Re: draft-newman-i18n-collation-09.txt just posted from Mark Davis on 2006-05-16 (public-ietf-collation@w3.org from May 2006)

From: Mark Davis <mark.davis@icu-project.org>
Date: Tue, 16 May 2006 12:37:54 -0700
To: "Arnt Gulbrandsen" <arnt@gulbrandsen.priv.no>
Cc: ietf-imapext@imc.org, ietf-mta-filters@imc.org, public-ietf-collation@w3.org
Message-ID: <30b660a20605161237x7bc5ba51v68f527a6e149c64b@mail.gmail.com>
Thanks. I'm at the UTC meeting right now, and we were just talking about
this. In general the committee is quite happy with the changes and
direction.

The remaining serious issue is the combinatorics. You have a question on the
open issue asking if the new DTD solves the issue, but as far as I can tell
it does not.

The combinatorics are very large for CLDR. (See
http://www.unicode.org/draft/reports/tr35/tr35.html#Locale_IDs). Here is a
back-of-the-envelope calculation:
- There are a couple of hundred locales and growing (
http://unicode.org/cldr/apps/survey)
- Many have variants; so all of the German ones can have "phonebook" for
example. That probably adds another 50 combinations, so call it around 300.
- All can be parameterized: with the following numbers of settings:
 5 strength, 2 alternates, 2 directions, 2 normalizations, 2 caseLevels, 3
caseFirsts, 2 hirgana, 2 numeric, for a total of 960 combinations.
 Since these are parameters, they can each be combined with all the locales,
so that gives about 30,000 different registrations.
- This doesn't account for the variableTop parameter, which takes a string,
and is at least theoretically, unbounded.
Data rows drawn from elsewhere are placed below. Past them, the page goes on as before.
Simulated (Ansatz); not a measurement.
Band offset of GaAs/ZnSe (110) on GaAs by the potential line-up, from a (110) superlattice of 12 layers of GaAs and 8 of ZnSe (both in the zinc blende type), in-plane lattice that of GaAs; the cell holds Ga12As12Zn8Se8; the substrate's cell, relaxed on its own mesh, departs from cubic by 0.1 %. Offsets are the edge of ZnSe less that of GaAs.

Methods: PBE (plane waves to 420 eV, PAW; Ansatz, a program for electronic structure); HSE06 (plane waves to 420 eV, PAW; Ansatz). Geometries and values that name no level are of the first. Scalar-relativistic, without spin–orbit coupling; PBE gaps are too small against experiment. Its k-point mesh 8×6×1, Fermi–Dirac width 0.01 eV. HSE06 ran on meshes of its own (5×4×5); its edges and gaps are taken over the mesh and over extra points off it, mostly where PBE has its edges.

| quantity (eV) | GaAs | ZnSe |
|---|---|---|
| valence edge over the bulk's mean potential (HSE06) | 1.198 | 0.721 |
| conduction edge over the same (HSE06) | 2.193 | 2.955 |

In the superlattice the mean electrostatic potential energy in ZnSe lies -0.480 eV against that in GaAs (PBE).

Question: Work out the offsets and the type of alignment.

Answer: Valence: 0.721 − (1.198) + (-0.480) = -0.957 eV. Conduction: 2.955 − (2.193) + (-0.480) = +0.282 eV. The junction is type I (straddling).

I'm sure what we don't want to see is 30,000 entries in the form discussed
in 7.5. Example Initial Registry Summary

What I suggest be done instead is that a set of parameters be registered.
Thus we could have the equivalent of:

CLDR-Parameters:
  locale=aa, aa_DJ, aa_ER, aa_ER_SAAHO, aa_ET, ..., zu_ZA
  collation=phonebook, ..., gb2312han
  colStrength=primary, secondary, tertiary, quaternary, identical
  ...
  variableTop=(u<unicodeCodePoint>)+

Then the corresponding line in 7.5 could be:

     i;basic;uca=5.0.0;uv=5.0.0;CLDR-Parameters    e, o, s   i18n

BTW, I'm going to be gone until June 7, so won't be able to respond until
then.

There are a few other areas where I have remarks on the language. In
particular, the handling of the error strings needs some further fixes. For
example, the following statement is false:

4.2.3.  Ordering
...
It MUST be transitive and trichotomous.

The way to handle this is to say that a collation is defined over a domain
of strings. Any string outside of that domain will is called "invalid", and
return an error value when used with any operation. Then you can truely say:

For all strings in its domain, it MUST it be transitive and trichotomous.

Mark


On 5/16/06, Arnt Gulbrandsen <arnt@gulbrandsen.priv.no> wrote:
>
> Arnt Gulbrandsen writes:
> > Mark Davis writes:
> >> ...
> >> At a quick glance, it appears that a number of comments have been
> >> incorporated.
> >
> > It is possible that some of my changes don't satisfy you. I had
> > conflicting requests for many things. Feel free to repeat, rephrase
> > or add arguments.
>
> In -10 (which I'll send off once I finish work this evening) I've made
> another few changes.
>
> >>>       > 2.4 Sort Keys
> >>>
> >>> The use of the term "collation canonicalization" to refer to sort
> >>> keys is very misleading. ...
> >
> > Changed; the text now speaks of sort keys. I'm afraid there still are
> > instances of the old term around, I found one today.
>
> In -10, all should be dead.
>
> >>> The term 'error' is also problematic, since what is really at issue
> >>> is a question of domain. For all those strings in the domain,
> >>> either 'equal' or 'not_equal' should be returned from the equality
> >>> function. For any string not in the domain, 'undefined' should be
> >>> returned.
> >
> > Not changed. Back in February, I agreed that "error" was not ideal,
> > but did not see "undefined" as better, and could not find a really
> > apt term. The collations were a little too well-defined in the
> > "undefined" cases then.
> >
> > However, in -10, I think they really will be undefined outside their
> > domain, so I'll change to using "undefined" instead of "error". (I'm
> > removing the bits that fall back to i;octet.)
>
> Changed. The fallback to i;octet is now in the server, if the protocol
> requires it.
>
> This means that if a server can escape implementing i;octet, it can keep
> all its strings in UCS-2 or UCS-4 internally, even as it implements
> collations which are defined in terms of octets.
>
> Arnt
>
Received on Tuesday, 16 May 2006 20:43:40 UTC